Students create original song and music video on John Lennon bus
Five Blair students won the John Lennon songwriting contest and spent Thursday, May 5 writing and recording an original song with three other students. The contest was sponsored by the John Lennon Educational Tour Bus, the National Education Association (NEA) and the racial unifying organization Oneness.
Blair was chosen as the site for the recording of the song and production of the music video primarily because of its large population and the school's myriad of art programs, not because the majority of winners were Blair students, said NEA's spokesperson Staci Maiers. The NEA was hoping to attract support for their Read Across American campaign by offering students the unique opportunity to create music in a professional environment.
In order to secure the rights to Lennon's name, Rothschild contacted Lennon's famous widow Yoko Ono who approved of the idea and gave Rothschild legal permission for them to use Lennon's likeness. "John believed in promoting music literacy for kids," said bus engineer Doug Lubowitz. "He was also a bit of a rebel."
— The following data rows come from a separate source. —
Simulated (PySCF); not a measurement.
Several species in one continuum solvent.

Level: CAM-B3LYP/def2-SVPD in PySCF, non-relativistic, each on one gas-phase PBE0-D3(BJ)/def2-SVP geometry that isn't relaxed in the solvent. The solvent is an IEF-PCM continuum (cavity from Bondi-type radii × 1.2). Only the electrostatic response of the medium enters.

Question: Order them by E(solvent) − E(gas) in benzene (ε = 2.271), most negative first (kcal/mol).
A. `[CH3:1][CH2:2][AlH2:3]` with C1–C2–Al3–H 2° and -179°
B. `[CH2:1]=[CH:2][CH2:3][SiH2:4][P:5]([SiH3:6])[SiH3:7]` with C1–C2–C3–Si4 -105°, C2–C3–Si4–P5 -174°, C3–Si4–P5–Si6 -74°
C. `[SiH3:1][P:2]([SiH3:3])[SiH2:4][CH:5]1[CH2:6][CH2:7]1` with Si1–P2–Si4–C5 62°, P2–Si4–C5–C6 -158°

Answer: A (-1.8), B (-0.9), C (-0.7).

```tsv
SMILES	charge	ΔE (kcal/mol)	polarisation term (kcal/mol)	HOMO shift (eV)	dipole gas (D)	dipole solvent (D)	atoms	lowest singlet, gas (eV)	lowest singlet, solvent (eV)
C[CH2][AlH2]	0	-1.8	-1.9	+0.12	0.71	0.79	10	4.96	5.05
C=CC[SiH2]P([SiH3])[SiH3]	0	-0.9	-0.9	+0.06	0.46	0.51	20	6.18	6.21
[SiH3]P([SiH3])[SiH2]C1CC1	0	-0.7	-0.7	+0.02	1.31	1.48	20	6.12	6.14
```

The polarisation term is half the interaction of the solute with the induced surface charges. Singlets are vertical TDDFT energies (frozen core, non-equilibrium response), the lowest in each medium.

The contest winners' day began at around 8 a.m. when they were herded in front of the bus for interviews and pictures with local press, while other Blair students were able to take quick tours of the bus's facilities. The tour bus is divided into two halves; the first functions as a kitchen and a multimedia mixer while the back functions as a recording studio. In between the two rooms are three tiny bunks for the bus's three engineers, Lubowitz, Steve Miller and Robert Healy, to use while on the road.
All three are music aficionados and have worked with instruments and harmonic engineering throughout college. Miller expounded on his love of music and why he believes the John Lennon bus is so important to kids, and said that it is vital that students "[use] music as a medium to get your word out."
In addition to helping out in the songwriting contest, the engineers also tour around with bands such as the Black Eyed Peas and appear at concerts like the WARPED tour and the JazzFest. The bus showed signs of wear and tear from musicians; Miller fondly pointed out a speaker which had been blown out by a member of the Black Eyed Peas.
Although the bus was full of high-tech equipment, it was still able to comfortably house the entire group of musicians in the back chamber while a growing group of reporters sat and watched the students on a monitor in the front of the bus. Representatives from BET, ABC, Fox, NBC, CBS, the Gazette and WTOP all appeared to cover the story throughout the day.
Grace Harter. Grace Harter is currently a CAP senior at Blair. She loves anything British, books, music, movies and of course Silver Chips Online. She'd like to close with a quote from "Ferris Bueller's Day Off" that is especially profound (and makes reference to her ultimate favorite … More »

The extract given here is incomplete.